Gartner Group: Arizona Internet vote paved way

Now that Arizona has completed the first binding election using the Internet

to cast ballots, governments at all levels should work to ensure that this

year's presidential election is the last one that will rely solely on paper

and "snail mail," according to analysts at the Gartner Group.

Despite the fact that Vice President Al Gore had already wrapped up

his party's nomination by the time the Arizona Democratic primary took place,

nearly three times as many people voted this year than did in 1996.

Despite some legal and technical glitches, that jump in turnout is largely

due to Internet voting, said Christopher Baum, vice president and research

area director for the Stamford, Conn.-based advising firm.

"The [online] election had numerous problems, including overloaded servers

and help desks, and less than one-third of online voters read the directions.

But you have to look at the results," Baum said in a Tuesday teleconference

from Gartner's Spring Symposium in San Diego.
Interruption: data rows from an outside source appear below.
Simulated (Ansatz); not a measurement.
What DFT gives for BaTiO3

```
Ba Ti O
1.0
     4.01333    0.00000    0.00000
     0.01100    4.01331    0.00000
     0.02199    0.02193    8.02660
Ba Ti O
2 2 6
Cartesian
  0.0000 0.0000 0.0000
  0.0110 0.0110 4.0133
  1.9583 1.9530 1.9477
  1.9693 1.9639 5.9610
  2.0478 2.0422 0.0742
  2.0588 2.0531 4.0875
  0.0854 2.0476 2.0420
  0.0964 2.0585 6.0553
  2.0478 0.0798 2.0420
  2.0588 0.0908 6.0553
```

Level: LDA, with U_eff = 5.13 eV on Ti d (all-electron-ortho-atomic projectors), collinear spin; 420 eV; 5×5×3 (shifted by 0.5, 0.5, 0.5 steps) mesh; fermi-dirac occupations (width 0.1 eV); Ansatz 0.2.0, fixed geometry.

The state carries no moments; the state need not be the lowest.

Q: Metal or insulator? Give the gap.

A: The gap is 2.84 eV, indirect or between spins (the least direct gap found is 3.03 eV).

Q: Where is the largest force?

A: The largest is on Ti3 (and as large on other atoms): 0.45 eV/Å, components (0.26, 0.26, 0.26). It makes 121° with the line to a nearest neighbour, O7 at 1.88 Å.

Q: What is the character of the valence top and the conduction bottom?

In 1996, 12,800 people voted in the election, but on the first day of

Internet voting this year, more than 13,000 people voted online, Baum said.

"At the end of the four days of Internet voting, just under 36,000 people

had voted online, which is nearly three times the total [number] in 1996,"

Baum said.

Although the results were promising, there are still problems that need

to be worked out. People are still hesitant to use computers and might not

have access to the necessary equipment, Baum said.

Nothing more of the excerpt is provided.